Spooky Stories for the Faint of Heart
Do you feel that? There’s a chill in the air and everything smells like pumpkin. Halloween is just around the corner and while your friends might be prepping their bloodiest costumes and scoping out haunted houses, you’re just hoping no one drops a bucket of pig’s blood on you. We get it. Scary isn’t everyone’s idea of a good time. Which is why we’ve put together this list of slightly spooky stories where something’s just a little off – paranormal books that will get you in the Halloween spirit without keeping you up all night.

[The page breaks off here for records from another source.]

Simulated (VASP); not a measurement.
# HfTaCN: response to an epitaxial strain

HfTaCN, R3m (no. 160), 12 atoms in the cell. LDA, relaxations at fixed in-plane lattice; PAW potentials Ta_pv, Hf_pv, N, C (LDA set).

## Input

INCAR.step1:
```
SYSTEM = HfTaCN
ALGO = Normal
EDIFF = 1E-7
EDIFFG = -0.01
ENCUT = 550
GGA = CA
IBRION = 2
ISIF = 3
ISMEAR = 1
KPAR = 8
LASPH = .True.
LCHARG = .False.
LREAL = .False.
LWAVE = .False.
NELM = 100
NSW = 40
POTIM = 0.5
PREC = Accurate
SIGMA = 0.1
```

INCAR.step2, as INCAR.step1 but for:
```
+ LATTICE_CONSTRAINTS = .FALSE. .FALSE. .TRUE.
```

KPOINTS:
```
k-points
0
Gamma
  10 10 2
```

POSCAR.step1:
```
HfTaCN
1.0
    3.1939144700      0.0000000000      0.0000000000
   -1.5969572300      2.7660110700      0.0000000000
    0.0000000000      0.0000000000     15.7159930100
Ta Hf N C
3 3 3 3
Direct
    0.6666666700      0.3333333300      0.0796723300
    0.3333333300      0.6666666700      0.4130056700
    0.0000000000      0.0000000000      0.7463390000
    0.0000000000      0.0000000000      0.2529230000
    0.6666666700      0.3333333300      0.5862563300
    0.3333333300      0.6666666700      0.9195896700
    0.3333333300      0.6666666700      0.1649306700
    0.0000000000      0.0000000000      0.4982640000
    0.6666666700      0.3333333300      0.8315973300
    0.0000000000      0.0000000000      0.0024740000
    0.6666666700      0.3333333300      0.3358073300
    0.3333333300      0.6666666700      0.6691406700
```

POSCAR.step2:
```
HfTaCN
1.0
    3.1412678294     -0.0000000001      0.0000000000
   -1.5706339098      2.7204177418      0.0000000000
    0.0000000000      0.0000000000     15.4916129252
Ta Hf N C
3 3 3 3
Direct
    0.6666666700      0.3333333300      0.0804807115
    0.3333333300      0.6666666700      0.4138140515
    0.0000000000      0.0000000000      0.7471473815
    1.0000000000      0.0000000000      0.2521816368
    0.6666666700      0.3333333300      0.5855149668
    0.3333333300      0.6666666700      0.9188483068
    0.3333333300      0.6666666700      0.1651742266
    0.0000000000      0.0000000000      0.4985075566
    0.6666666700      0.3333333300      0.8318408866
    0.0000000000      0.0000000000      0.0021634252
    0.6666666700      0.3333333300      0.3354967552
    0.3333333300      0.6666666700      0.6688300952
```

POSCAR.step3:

The Name of the Star by Maureen Johnson
Our first recommendation in the land of easy-to-stomach scary stories is Maureen Johnson’s The Name of the Star, the first novel in her Shades of London series. When Rory Deveraux arrives at a boarding school in London from her sleepy hometown in Louisiana, the last thing she’s expecting is a resurgence of the Jack the Ripper killing spree from over a hundred years ago. And Rory thinks she can help catch the man responsible. The only problem is she’s the only person who can see him. Hungry for more? Check out the rest of Johnson’s fast-paced series by reading The Madness Underneath and The Shadow Cabinet. You’ll be devouring these books well into November!
The Diviners by Libba Bray
If 1920s New York and flappers are more your speed, check out The Diviners by Libba Bray. Bray’s young adult novels consistently knock it out of the park and this book is no exception. At 496 pages, it’s a meaty work of historical fiction about jazz, murder, and a museum of the occult. It’s delightfully spooky and gentle all at once. If you’re craving more Diviners magic, complete the trilogy with Lair of Dreams and Before the Devil Breaks You.
Lincoln in the Bardo by George Saunders
When you pick up a George Saunders book, you know you’re in for a story that grabs you by the heart and threatens to never let go. It’s up to the reader to determine whether that’s a good feeling – a jolting embrace or a strangling. In Lincoln in the Bardo, Saunders assembles a cavalry of spirits, teeming to cross over into the afterlife. One of those spirits is 11-year-old Willie, a favorite son of President Lincoln. If you enjoy a little historical fiction with your ghouls, this book is for you. It’s packed with masterful language, brilliant storytelling, and just a dash of paranormal history.
Beloved by Toni Morrison
After Sethe, an escaped slave, kills her two-year-old daughter to prevent her from being captured by plantation owners. Years later, the daughter, called Beloved, comes back to haunt her mother’s home in Cincinnati, Ohio. It’s a novel heavy with the desolation of slavery in the United States and its implications in a post-Civil War society, but, like The Underground Railroad, it’s an essential novel for today’s readers. The heavy presence of the supernatural throughout this book makes now as good a time as any to read Toni Morrison’s magnificent novel.
Pride and Prejudice and Zombies by Jane Austen & Seth Graham-Smith
“It is a truth universally acknowledged that a zombie in possession of brains must be in want of more brains.” Hang on, that can’t be right. Sword-wielding Bennett sisters? A Mr. Darcy known not for his wealth, but for his zombie hunting? An abundance of braiiiiiiiiiiiins? We’ll urge you to skip the movie because it’s gory and full of things the go bump in the night, but Seth Graham-Smith’s adaptation of Pride and Prejudice for a horror-seeking audience is the perfect balance of Halloween carnage and Austen comfort. If you’re craving more Quirk Classics, check out Sense and Sensibility and Sea Monsters, The Meowmorphosis, and Android Karenina.